I decided to wait until certain “celebrities” had lost their limelight before breaching this subject.  Conservative evangelical arguments revolve around two things: sexual abstinence and anything not abortion.  However this leads to problems once reality sets in.  Perhaps the biggest campaign is an abstinence-only pledge.  However, very few evangelical teens actually follow through with this to marriage (source).  In fact, evangelical teens are no different than other teens regarding sexual practices with only one exception: evangelical teens delay their “debut” 18 months longer to age 16.  This combined with the push for abstinence-only education leads to evangelical teens not knowing how to effectively use contraception.  As a result, groups which have high abstinence-only pledge rates (read evangelical teen groups) also have higher rates of STDs and unwanted pregnancies (source).  All of this leads to the conclusion that sexual education should be an important part of any teen’s upbringing.

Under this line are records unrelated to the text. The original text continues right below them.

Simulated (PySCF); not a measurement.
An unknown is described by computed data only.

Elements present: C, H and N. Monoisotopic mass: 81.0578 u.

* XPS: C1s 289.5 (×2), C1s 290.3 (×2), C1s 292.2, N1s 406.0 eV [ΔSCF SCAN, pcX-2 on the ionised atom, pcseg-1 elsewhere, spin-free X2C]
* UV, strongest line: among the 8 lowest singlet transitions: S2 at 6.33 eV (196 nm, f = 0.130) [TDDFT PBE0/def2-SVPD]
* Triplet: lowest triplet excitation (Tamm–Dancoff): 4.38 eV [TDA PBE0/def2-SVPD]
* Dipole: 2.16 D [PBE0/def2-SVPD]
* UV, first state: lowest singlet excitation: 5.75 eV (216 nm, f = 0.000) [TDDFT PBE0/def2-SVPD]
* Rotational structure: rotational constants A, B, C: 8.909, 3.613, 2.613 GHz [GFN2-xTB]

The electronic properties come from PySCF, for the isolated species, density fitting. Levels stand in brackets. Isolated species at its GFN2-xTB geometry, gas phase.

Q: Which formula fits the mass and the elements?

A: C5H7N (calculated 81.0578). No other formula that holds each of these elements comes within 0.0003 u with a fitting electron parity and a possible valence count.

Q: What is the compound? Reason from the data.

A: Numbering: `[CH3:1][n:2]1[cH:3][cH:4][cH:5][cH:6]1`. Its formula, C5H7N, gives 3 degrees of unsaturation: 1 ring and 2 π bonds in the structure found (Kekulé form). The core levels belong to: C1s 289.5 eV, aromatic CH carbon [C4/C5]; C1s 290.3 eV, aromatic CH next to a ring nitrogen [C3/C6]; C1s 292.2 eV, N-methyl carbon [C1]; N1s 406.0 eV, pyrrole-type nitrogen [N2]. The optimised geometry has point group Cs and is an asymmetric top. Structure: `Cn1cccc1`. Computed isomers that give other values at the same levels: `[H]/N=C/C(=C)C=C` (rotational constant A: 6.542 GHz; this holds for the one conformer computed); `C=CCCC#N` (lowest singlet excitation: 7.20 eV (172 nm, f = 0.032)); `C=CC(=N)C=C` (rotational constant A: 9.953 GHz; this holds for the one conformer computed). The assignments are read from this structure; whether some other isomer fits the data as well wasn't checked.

A second strand in this discussion is the reaction on failure.  While many would believe that a family which pushes for abstinence-only would be devastated when a teen revealed her being pregnant, the opposite is the case.  Most evangelical families are nonchalant on hearing this news.  This eventually leads to early marriage, divorce, and other “dysfunctional” dynamics which society–particularly socially conservative society–abhors.  In othe words, conservative evangelicals tend to breed an environment which fosters the very things they abhor.